Here’s an experiment. Tell a large group of people who depend on you for authoritative information and societal analysis that someone is fascism incarnate for months on end. Cast this person as a singular threat to democracy who, if he hasn’t already, will do everything in his power to subvert the very freedoms that their lives are based upon. After whipping the group into a frenzy, such that they react to the physical presence of this person as an occasion to riot, condemn them for acting on what you’ve told them.
Such is the case right now at Vox, which recently suspended editor Emmett Rensin for his tweets that encouraged people to riot at Trump rallies. The offending tweets were, of course, sent out on a night when an actual riot took place, when supporters at a Trump rally in San Jose were beaten, bloodied, pelted with eggs, and generally harassed by a crowd of close to 400 protesters. Rensin was castigated for inciting violence and suspended by Vox. In a statement, editor-in-chief Ezra Klein said that while Vox doesn’t “take institutional positions on most questions,” Rensin had crossed a boundary by “directly encouraging dangerous, illegal activity,” and would be suspended as such.
This, of course, is the same Ezra Klein who, in a video posted back in February, called Donald Trump “dangerous”, “extreme”, and “terrifying.” The same Ezra Klein whose website publishes articles like this, this, and this, that last one coming just yesterday.

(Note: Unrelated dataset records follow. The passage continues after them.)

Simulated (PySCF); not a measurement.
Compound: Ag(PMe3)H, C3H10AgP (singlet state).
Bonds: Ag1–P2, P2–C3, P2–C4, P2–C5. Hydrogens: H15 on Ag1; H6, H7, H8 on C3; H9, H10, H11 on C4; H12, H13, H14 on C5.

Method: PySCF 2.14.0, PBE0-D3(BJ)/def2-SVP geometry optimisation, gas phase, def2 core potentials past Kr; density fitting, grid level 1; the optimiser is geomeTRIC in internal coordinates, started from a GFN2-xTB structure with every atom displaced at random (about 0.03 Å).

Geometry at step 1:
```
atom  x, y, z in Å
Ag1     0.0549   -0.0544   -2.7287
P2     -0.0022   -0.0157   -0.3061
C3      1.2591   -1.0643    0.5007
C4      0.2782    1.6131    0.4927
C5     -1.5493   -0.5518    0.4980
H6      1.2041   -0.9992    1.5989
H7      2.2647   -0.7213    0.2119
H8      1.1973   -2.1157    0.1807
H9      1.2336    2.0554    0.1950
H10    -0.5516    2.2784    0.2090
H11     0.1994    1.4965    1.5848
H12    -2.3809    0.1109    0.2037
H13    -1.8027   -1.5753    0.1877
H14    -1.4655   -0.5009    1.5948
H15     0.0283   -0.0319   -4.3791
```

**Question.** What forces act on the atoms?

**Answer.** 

But it’s not just Vox. Every publication from the New York Times to The Atlantic and every public intellectual worth their salt has either outright compared Trump to Hitler or painted him as the harbinger of the end-times. Even Andrew Sullivan called him an “extinction-level threat.”
As Rensin tweeted:
Listen, if Trump is Hitler then you’ve got no business condemning rioters. If he isn’t, you’ve got no business pretending normal is better.
— Emmett Rensin (@emmettrensin) June 3, 2016
He followed that up with a lot more of the same, but it basically boils down to this: if liberal publications and intelligentsia believe what they say, i.e., that Trump is a fascist demagogue who will unequivocally destroy democracy and America’s reputation in the world, then how can they turn around and condemn their readers for acting on the information presented to them?
Rensin, for his part, clarified that he believed that violence against the actual rally-goers was morally reprehensible and should be denounced, but that property destruction was perfectly acceptable for people who believed that they were opposing the rise of a would-be tyrant. This was a sort of hair-split that came pretty late in his stream of tweets about the incident, and his original tweet, “If Trump comes to your town, start a riot” is hardly that clear or reasonably defensible. But his point, even if it got lost in the shuffle, speaks to something larger.
He calls the whole phenomena “concern trolling,” an act in which the media stokes a concern for months on end, only to condemn those who act on those concerns. He compared the recent round of tut-tutting to those who believed, on one hand, that deeply ingrained white supremacy and structural racism in Ferguson had resulted in the death of Michael Brown, while, on the other hand, criticized protestors for operating outside of democratic boundaries by rioting. Slovenian philosopher Slavoj Žižek wrote about this in Welcome to the Desert of the Real:
When today’s Left bombards the capitalist system with demands it obviously cannot fulfill… it is basically playing a game of hysterical provocation… The problem with this strategy, however, is not only that the system cannot meet these demands, but that, in addition, those who voice them do not really want them to be realized.
Meaning, it’s awfully easy for liberal elites to levy radical charges—like, Trump will end America—knowing that they’ll never have to act on those charges. “In this way,” Žižek writes, “they can hypocritically retain their clear radical conscience while continuing to enjoy their privileged position.”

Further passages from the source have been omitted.